Harmoniehof Amsterdam
J.C. van Epen
Abstract
The aim of the Dutch Housing Act of 1902 was to relieve the worst failings in the public housing situation, particularly among the poorest section of the population. This did not mean, however, that improvements were not desired for those who were better situated. For this reason the ‘Amsterdamsche Coöperatieve Woonvereeniging “Samenwerking”’ (‘collaboration’) was founded in 1908. The initiators of this housing corporation were a small group of higher-level civil servants of the City of Amsterdam who intended to build their own homes.
The first two projects realized by ‘Samenwerking’ (in 1910 and 1913, both designed by architect M.J.E. Lippits) were of modest proportions. The ‘third construction’, completed between 1919 and 1922 and designed by architects Lippits and J.C. van Epen, was much larger. It numbered about 800 dwellings housed in six city blocks. The buildings around the Harmoniehof, by Van Epen, form the heart of this third project.
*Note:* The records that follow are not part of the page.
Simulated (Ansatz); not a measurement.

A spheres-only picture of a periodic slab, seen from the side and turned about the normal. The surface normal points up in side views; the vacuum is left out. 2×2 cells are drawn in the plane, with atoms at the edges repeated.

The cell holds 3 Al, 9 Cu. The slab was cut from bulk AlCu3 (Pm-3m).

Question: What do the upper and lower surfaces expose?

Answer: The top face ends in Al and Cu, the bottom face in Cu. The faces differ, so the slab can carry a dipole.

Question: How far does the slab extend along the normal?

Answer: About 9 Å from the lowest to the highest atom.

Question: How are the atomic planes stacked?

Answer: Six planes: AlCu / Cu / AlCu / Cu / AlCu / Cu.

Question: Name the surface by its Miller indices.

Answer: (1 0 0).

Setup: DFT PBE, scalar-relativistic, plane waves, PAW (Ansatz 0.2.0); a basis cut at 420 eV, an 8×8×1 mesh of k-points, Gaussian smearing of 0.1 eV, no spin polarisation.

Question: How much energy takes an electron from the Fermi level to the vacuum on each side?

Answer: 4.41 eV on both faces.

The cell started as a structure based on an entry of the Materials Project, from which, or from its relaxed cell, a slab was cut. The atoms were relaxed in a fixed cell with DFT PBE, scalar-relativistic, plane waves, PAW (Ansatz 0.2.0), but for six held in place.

Van Epen’s project consists of two city blocks and eight semi-detached houses arranged around a public garden. The housing blocks, oriented east-west, are long and narrow: 180 by 40 m. The inner space, used as private gardens for the ground-floor apartments, is a mere 12 m wide. As compensation there is an elongated green strip between the two building blocks, closed off at both ends by four substantial townhouses, each consisting of two semi-detached houses. This is the actual Harmoniehof, enclosed by a low steel fence: a public garden with grass, green borders and a central water feature, with four sizable trees at the corners. Outside the fence two wooden benches, with their backs to the street and the houses, look out onto this garden.